How Language Influences Visual Bias in Vision Language Models

Visual Perception of AI Models: Shape or Texture?

Vision Language Models (VLMs) have revolutionized computer vision in recent years. They enable a variety of new applications, from zero-shot image classification and image description to answering visual questions. In contrast to purely image-processing models, VLMs offer the ability to access visual content through language. The diverse applications of these models raise the question of how closely their visual perception aligns with that of humans. In particular, it is interesting to investigate how VLMs adopt human visual biases through the multimodal fusion of image and text, or whether they simply inherit them from pure image processing models.

A significant visual bias is the so-called texture-shape bias, which describes whether local or global information is dominant. Simply put: Does the model focus more on the fine details of the surface (texture) or on the general shape of an object? Humans tend strongly to recognize objects based on their shape. This study investigates how this bias is expressed in a range of common VLMs.

Surprisingly, the research shows that VLMs are often more focused on shape than their underlying image processing models. This suggests that visual biases are modulated by text in multimodal models. If text does indeed influence visual biases, it could mean that we can control these biases not only through visual input, but also through language.

This hypothesis was confirmed by extensive experiments. The researchers succeeded in controlling the shape bias solely through the formulation of prompts, i.e., the text inputs for the model, from 49% up to 72%. However, the strong human shape bias of 96% remains unattainable for all VLMs tested.

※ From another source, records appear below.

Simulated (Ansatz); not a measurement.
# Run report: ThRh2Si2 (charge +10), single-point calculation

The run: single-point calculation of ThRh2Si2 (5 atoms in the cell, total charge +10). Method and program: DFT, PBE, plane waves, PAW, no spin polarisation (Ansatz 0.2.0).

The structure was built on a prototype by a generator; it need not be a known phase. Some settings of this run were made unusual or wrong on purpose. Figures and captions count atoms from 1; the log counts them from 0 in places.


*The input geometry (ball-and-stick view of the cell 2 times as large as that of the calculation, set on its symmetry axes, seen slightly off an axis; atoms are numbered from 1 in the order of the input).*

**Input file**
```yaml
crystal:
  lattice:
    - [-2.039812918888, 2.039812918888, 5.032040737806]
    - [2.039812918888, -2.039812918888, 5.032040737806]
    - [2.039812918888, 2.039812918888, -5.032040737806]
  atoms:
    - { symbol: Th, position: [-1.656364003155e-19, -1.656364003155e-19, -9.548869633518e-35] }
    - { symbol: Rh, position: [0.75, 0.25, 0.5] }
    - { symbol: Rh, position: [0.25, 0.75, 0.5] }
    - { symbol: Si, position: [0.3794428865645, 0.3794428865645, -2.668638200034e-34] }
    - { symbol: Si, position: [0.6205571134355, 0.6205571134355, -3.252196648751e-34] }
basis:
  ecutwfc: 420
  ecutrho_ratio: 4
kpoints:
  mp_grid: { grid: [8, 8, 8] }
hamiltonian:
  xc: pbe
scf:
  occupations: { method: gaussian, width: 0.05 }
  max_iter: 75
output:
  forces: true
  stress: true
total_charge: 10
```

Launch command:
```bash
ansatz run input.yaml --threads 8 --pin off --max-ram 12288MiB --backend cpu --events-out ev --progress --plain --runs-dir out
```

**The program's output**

The Significance of the Research for the Development of AI

The results of this study are of great importance for the further development of AI models. They show that the integration of text into visual models not only opens up new application possibilities, but also influences the way these models process visual information. Understanding and controlling visual biases is crucial for developing AI systems that function reliably and robustly in real-world application scenarios. The ability to control biases through language opens up new avenues for developing AI partners that can adapt to the specific needs and requirements of their human users.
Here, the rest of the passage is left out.